In some implementations, the gain controller 250 can be implemented in software, as illustrated in FIG. 5. Here, a computing apparatus 560 includes a digital signal processor 562 and storage medium 564 (e.g., memory, hard drive, etc.) encoding gain controller instructions 250i that, when executed by the digital signal processor, cause the computing apparatus to carry out at least some operations performed by the gain controller 250 as part of processes 352, 354 and 456. In some implementations, the computing apparatus 560 is implemented using one or more integrated circuit devices, such as a system-on-chip (SOC) implementation.

FIG. 6 is a flowchart of an example of a process 600 for suppressing sharp noise from one or more audio signals. The process 600 can be performed using the signal processing system 100 that includes the gain controller 150. In some implementations, the gain controller 150 of the signal processing system 100 can be configured like the gain controller 250. Moreover, in some implementations, a portion 600A of the process 600 can be performed by the beam forming stage 102, and another portion 600B of the process 600 can be performed by the gain controller 150.

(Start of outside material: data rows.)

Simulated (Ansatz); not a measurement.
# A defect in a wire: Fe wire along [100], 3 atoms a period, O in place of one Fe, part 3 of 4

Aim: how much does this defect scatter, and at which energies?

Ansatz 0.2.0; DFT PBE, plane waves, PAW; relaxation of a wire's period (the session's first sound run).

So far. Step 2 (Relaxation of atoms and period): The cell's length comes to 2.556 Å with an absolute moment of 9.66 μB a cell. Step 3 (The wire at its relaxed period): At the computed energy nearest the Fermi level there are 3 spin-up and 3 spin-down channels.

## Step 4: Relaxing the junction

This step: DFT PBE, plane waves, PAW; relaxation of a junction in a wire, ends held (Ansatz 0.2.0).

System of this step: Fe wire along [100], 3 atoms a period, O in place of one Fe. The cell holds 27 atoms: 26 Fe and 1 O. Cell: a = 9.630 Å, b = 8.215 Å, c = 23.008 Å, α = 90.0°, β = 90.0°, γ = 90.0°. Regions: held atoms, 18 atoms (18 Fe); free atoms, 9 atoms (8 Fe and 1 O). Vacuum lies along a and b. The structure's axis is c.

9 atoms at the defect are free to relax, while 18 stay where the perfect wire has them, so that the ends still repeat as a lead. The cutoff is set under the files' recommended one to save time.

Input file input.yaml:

At 610, the beam forming stage 102 of the signal processing system 100 receives input audio signals 101A, 101B that include speech and ambient noise with sharp noise, such that instances of the ambient noise with the sharp noise are delayed with respect to each other on the input audio signals. The sharp noise can be caused by a plate hitting the ground, or can be caused by keyboard clicks, for instance.

At 620, the beam forming stage 102 determines an average input audio signal 115 and at least one reference noise 125 (e.g., either 125A or 125B or both) based on the input audio signals 101A and 101B. Each of the average input audio signal 115 and the reference noise 125 includes the ambient noise with the sharp noise. Details of the determination of the average input audio signal 115 and of the determination of the reference noise 125 are described above in connection with FIGS. 1A-IC.

At 625, the beam forming stage 102 processes the average input audio signal 115 together with the at least one reference noise 125 to determine a preprocessed signal 141 (where the latter is also referred to as an amplifier input signal 141). The preprocessed signal 141 includes undistorted speech and the sharp noise of the ambient noise. Here, most of the ambient noise, except for the sharp noise, has been suppressed from the preprocessed signal 141. Details of the processing of the average input audio signal 115 together with the at least one reference noise 125 to determine the preprocessed signal 141 are described above in connection with FIGS. 1A-ID. FIG. 7C is a graph 760 that shows an example of a preprocessed signal 141′ determined by the beam forming stage 102 that includes speech and sharp noise caused by keyboard clicks. FIG. 8C is a graph 860 that shows another example of a preprocessed signal 141″ determined by the beam forming stage 102 that includes another speech and another sharp noise caused by keyboard clicks.

In parallel, or sequentially, to the beam forming stage 102 performing the operations associated with 625, the sharp noise suppressing stage 140 performs a sequence of operations 630-660, in the following manner.

At 630, the sharp noise suppressing stage 140 determines a first filtered signal using a linear filter on the reference noise 125. To perform 630, the sharp noise suppressing stage 140 uses the gain controller 150, implemented as the gain controller 250 that includes a linear filter 252, as shown in FIG. 2. The linear filter 252 determines the first filtered signal 253 using the process 352 described above in connection with FIGS. 3A, 3C-3E.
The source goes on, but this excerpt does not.